In a little less than two months AMD's groundbreaking 3rd Generation Ryzen 3000-series CPUs will have been with us for a year, a year of ballooning core counts and the debut of PCI-Express 4.0. Spring will at the very least see the release of entry-level Zen 2 CPUs and the B550 motherboard platform, and 4000-series APUs are heavily rumoured to be on the cards. But these might not be the only hardware launches announced before the season gives way to Summer.
The previous cadence of major Ryzen platform updates staggered each major release roughly every thirteen months, although that's averaging across only three data points. Furthermore, a mainstream platform update ahead of the all-important 'back to school' period is almost expected, particularly to give a fresh lick of paint (and some marketing oomph) to the enthusiast end of the range which now has keener competition. Zen 3 is anticipated to be arrive in late 2020/21, and so a Zen 2 refresh - perhaps manufactured on a slightly more mature 7nm process - has always been a possibility and now appears to be highly likely.
Two fresh rumours have surfaced of a refreshed enthusiast range this past week. The first ropes in a press slide one of AMD's motherboard partners outlining CPU support that mentions "Matisse & Refresh", Matisse being the codename of 3rd Gen. Ryzen 3000-series CPUs. This was later accompanied by a tweet from Twitter user and repeat leaker @9550pro stating two new AMD SKUs: the 3750X and 3850X.
Just a day later WCCFTech contradicted those rumours a little. They agree that refreshed Matisse CPUs are planned, but that the nomenclature used will be 3900XT/3800XT/3600XT for the 12, 8 and 6-core refreshes respectively. It would be the first time the 'XT' suffix has been present on an AMD CPU product, but they are currently a part of Radeon's performance GPU naming scheme as seen in the Radeon RX 5700XT. Furthermore, the 'XT' suffix has a storied history within the Radeon graphics brand.
WCCFTech go on to state that these CPUs will utilise an optimised 7nm manufacturing process, and as a result higher operating clockspeeds and more robust dynamic overclocking than their older siblings. They have embedded the above product names in an image with the typical AMD standardised font, but there's little in the way of concrete evidence being offered.

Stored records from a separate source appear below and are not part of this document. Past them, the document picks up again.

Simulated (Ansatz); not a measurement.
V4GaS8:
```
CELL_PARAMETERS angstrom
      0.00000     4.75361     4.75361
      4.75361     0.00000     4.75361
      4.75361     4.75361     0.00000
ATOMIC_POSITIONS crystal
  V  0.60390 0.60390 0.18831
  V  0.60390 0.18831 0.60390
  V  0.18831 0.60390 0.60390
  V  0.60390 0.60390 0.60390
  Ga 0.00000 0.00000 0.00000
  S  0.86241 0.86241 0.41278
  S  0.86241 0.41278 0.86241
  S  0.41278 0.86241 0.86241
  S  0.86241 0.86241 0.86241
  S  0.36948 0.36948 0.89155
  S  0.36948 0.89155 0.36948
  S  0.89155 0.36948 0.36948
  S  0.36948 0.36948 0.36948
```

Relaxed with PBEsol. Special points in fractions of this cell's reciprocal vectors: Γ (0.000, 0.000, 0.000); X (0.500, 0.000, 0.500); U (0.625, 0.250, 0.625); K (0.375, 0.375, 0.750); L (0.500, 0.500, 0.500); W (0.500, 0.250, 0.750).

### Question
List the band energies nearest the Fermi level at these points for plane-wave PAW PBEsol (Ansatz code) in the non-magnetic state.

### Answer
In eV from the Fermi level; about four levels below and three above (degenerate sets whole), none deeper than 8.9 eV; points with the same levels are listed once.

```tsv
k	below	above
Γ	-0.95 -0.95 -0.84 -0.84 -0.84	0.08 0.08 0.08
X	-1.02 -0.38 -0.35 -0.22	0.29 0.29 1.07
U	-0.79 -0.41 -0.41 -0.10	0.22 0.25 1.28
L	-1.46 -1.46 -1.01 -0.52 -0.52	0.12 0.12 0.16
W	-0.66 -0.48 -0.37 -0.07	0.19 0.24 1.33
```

Aspects which both reports agree on are the announcement and launch dates of the new chips. They should be unveiled on June 16th alongside B550 motherboard retail availability, and arrive on store shelves on July 7th exactly one year on from the first 3rd Gen. Ryzen 3000-series processors.
Rumours like these should always be taken with a pinch of salt, particularly when they contradict in even apparently minor ways. We'd lean towards the latter of the two if pushed, if only because refreshing both the 3700X and 3800X would be redundant at this point.